The message signal Tm, for example the application of battery voltage for time Tm, which appears on lead 23 is delivered simultaneously via leads 23, 23, 27 and 26 respectively to a frequency divider 29 and a parallel to serial converter 32. In a similar fashion, message signal Tm which appears on lead 23 is delivered to a carrier transmitter 25 wherein a digital-to-analog converter 37, a low pass filter 39, and a carrier transmitter 41 simultaneously receive message signal Tm via leads 23, 28, 28a; 23, 28, 28b, and 23, 28, 28c respectively. The digital to analog converter 37 is electrically connected via lead 38 to a low pass filter 39 which in turn is electrically connected via lead 40 to carrier transmitter 41. The cooperative function of the digital to analog converter 37, low pass filter 39, and carrier transmitter 41 will be explained more fully hereinafter.

It has been earlier indicated that the frequency divider 29 receives a pair of inputs namely a digital pulse at frequency fc via leads 15, 15a from clock 14 as well as message signal Tm at a message separation interval Tb via leads 27, 24, 23 from power switch 21. The frequency divider 29 operating at a frequency fd establishes a data rate. The frequency divider output can be seen on line C of FIG. 2 where dashed lines outline the envelopes 46, 47, 48 of bursts of digital signals at frequency fd.

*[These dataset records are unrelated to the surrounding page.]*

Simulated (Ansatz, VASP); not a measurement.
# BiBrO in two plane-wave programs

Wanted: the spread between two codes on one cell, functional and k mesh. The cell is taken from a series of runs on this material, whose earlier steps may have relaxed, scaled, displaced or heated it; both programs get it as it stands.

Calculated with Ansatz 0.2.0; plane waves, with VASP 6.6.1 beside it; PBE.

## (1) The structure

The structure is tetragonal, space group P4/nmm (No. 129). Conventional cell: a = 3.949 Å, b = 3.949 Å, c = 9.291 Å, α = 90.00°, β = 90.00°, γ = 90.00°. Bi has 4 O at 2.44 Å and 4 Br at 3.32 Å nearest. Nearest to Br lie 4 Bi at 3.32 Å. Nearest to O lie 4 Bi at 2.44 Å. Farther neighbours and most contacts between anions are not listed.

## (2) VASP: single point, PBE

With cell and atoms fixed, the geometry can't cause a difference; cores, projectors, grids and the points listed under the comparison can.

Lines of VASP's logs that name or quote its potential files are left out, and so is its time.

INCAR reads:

The parallel-to-serial converter 32 receives the signal in form shown in line C of FIG. 2 via lead 31 from the frequency divider 29. The parallel-to-serial converter 32 has a reference numeral 33 and an associated arrow 33 to a plurality of address lines as shown which are fed to converter 32. These address lines provide a digital coded unique address. A plurality of data or command function lines are also fed to the converter 32 and are designated by reference numeral 34 and associated arrow.

The equipment that is connected respectively to the address lines 33 and data or command function lines 34 represent state of the art devices the details of which do not form a part of the invention. Suffice it to say that there are push buttons, switches or joy stick controls which when activated initiate the coded data to these lines 33 and 34.

The readers' attention is now directed to line D of FIG. 2 where there is illustrated the envelope of the wave form that appears on lead 36 from the parallel-to-serial converter 32. At the right hand end of the wave form of line D, FIG. 2 there is shown for purposes of illustration in exaggerated detail a single message signal Tm which has encoded in its digital format a unique coded address portion and a coded command portion.

The digital-to-analog converter 37, low pass filter 39, and carrier transmitter 41 represent a state of the art arrangement whose function is to provide either an FM modulated carrier transmitter output or an AM modulated carrier as shown on line E, FIG. 2. The modulated carrier transmitter output of line E, FIG. 2 is delivered via lead 42 from the carrier transmitter 25/41 to antenna 43.

Reference is now made to FIG. 3 which illustrates an electrical system in block diagram form. The electrical system of FIG. 3 depicts the remote receiver located at the equipment 82 to be controlled. The explanation that follows will make continuous reference to the wave forms set forth in FIG. 2 in order that the reader gain an appreciation of the real time operation of the receiver portion of the remote equipment control system that embodies the invention.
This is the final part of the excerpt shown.